Topic: Everything you need to know about broadcom hardware (Part 1)

Inside pretty much any home router or access point you'll find the following
- flash chip (2M, 4M or somewhat rarely 8M)
- ram (4x the amount of flash)
- cpu (mips; provided by a broadcom 47xx or 5352)
- 6 port vlan managed switch (adm6996l, or more commonly the broadcom "roboswitch")
- wifi (broadcom 43xx based)

Chances are that almost all of that functionality will come from one or two Broadcom chips. The ram and flash are the exception.

Depending on the device you could have as little as 2/8 (ram/flash) or as much as 8/32, but by far the most common combination is 4/16; probably an intel flash chip.

The flash chip can be represented as a large block of continuous space:

[ start of flash ...... end of flash ]

There is no ROM to boot from; at power up the CPU begins executing the code at the very start of flash. Luckily this isn't the firmware or we'd be in real danger every time we reflashed. Boot is actually handled by a section of code we tend to refer to as the boot loader. In Broadcom devices this is CFE -- "Common Firmware Environment"; think of it like the BIOS in your computer.

(note - in wrt54g v1.x hardware, it was actually another boot loader called "PMON", it wasn't until the wrt54g v2.0 that they switched to CFE; both provide the exact same functionality)

[ CFE ] [ firmware ....... ] [ NVRAM ]

(there's no actual partitions, just hard coded locations)

The job of the boot loader is to initialize the memory and other hardware and then begin booting the firmware. In most cases there's a recovery mechanism that allows you to reflash the firmware so that a bad flash doesn't render the device useless. CFE does this through the use of a TFTP server; this can be triggered by the firmware not matching the firmware checksum, the boot_wait variable or via CFE's serial console command line.

If you dig into the "firmware" section you'll find a trx. A trx is just an encapsulation, which looks something like this -

[ HDR0 ][ length ][ crc32 ][ flags ][ pointers ][ data ... ]

"HDR0" is a magic value to indicate a trx header, rest is 4 byte unsigned values followed by the actual contents. In short, it's a block of data with a length and a checksum. So, our flash usage actually looks something like this:

[ CFE ][ trx containing firmware ][ NVRAM ]

Except that the firmware is generally pretty small and doesn't use the entire space between CFE and NVRAM:

[ CFE ][ trx firmware  ][ unused ][ NVRAM ]

(Note: that the <model>.bin files are nothing more than the generic trx file with an additional header appended to the start to identify the model. The model information gets verified by the vendor's upgrade utilities and the remaining data -- the trx -- gets written to the flash. When upgrading from within openwrt remember to use the trx file.)

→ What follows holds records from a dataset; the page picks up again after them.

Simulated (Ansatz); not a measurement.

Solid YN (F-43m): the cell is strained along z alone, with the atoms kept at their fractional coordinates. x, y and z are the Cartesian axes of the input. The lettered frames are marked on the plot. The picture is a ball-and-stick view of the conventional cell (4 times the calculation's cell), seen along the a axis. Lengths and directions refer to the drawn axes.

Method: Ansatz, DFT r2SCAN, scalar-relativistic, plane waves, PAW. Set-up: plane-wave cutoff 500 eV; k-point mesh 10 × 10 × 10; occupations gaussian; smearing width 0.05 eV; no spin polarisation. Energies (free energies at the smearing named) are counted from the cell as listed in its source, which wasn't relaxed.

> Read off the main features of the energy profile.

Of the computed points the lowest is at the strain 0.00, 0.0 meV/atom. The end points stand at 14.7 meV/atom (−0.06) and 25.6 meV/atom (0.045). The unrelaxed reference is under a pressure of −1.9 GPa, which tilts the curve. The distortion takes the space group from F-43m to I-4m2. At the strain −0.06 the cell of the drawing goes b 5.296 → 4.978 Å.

So what exactly is the firmware?

The boot loader really has no concept of filesystems, it pretty much assumes that the start of the trx data section is executable code. So, at the very start of our firmware is the kernel. But just putting a kernel directly onto flash is quite boring and consumes a lot of space, so we compress the kernel with a heavy compression known as LZMA. Now the start of firmware is code for an LZMA decompress:

[lzma decompress][lzma compreszsed kernel]

Now, the boot loader boots into an LZMA program which decompresses the kernel into memory and executes it. It adds a second to the bootup time, but it saves a large chunk of flash space. (And if that wasn't amusing enough, it turns out the boot loader does know gzip compression, so we gzip compressed the LZMA decompression program)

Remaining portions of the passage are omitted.